742. Closest Leaf in a Binary Tree

Problem Description

Given a binary tree where each node has a unique value and a target integer k, find the value of the nearest leaf node to the target k. A leaf node is a node with no children. "Nearest" means the minimum number of edges to traverse from the target node to a leaf node.

Solution: DFS + BFS

This solution uses a two-step approach:

  1. Depth-First Search (DFS) to build an adjacency graph: The DFS traversal creates an undirected graph representing the tree's connections. Each node is connected to its parent, left child, and right child. This allows us to easily traverse the tree from any node, regardless of the parent-child relationship.
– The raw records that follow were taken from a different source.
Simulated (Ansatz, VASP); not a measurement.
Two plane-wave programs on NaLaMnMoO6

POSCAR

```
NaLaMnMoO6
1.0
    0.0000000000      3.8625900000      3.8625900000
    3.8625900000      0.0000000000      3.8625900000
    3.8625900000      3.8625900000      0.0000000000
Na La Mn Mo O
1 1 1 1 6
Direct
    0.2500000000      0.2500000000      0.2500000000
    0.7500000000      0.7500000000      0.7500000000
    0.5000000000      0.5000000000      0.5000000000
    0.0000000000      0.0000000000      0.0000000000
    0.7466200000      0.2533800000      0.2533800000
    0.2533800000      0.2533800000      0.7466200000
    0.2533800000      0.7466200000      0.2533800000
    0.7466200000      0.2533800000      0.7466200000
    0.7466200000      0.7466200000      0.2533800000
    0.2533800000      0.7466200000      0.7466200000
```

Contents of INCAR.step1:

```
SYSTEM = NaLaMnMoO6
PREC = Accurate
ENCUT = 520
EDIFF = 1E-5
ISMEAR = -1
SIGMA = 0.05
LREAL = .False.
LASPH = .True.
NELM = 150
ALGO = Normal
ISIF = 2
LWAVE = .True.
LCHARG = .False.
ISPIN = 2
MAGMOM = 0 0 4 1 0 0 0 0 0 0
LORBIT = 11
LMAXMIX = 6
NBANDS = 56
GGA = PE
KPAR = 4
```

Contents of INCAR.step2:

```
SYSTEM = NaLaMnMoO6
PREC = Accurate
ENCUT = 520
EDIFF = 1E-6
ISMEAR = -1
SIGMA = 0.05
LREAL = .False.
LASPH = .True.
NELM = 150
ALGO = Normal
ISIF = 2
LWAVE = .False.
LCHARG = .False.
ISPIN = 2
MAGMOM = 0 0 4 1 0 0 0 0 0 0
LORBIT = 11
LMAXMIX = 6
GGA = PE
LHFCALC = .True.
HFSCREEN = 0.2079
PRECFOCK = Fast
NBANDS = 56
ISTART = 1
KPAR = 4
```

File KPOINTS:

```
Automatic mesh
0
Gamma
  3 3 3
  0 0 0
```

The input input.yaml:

  2. Breadth-First Search (BFS) to find the closest leaf: Starting from the target node (k), BFS systematically explores the graph level by level. The first leaf node encountered is the closest leaf.

Algorithm

  1. DFS:

    • A recursive dfs function traverses the tree.
    • It adds edges to the graph (g) connecting each node to its parent, left child, and right child. The graph is implemented using a dictionary (Python) or map (Java, C++, Go) where keys are nodes and values are lists of adjacent nodes.
    • We pass the parent node (fa) as an argument to connect each node to its parent.

  2. BFS:

    • Initialize a queue q with the target node (the node with value k).
    • Maintain a vis set to keep track of visited nodes during the BFS traversal. This prevents cycles and ensures efficient search.
    • Start BFS:
      • Dequeue a node from q.
      • If it's a leaf node (no children), return its value.
      • Otherwise, add its unvisited neighbors to q and mark them as visited in vis.

Time and Space Complexity

  • Time Complexity: O(N), where N is the number of nodes in the tree. Both DFS and BFS traverse the tree at most once.
  • Space Complexity: O(N) to store the adjacency graph g and the vis set. In the worst case (a skewed tree), the queue in BFS can also take O(N) space.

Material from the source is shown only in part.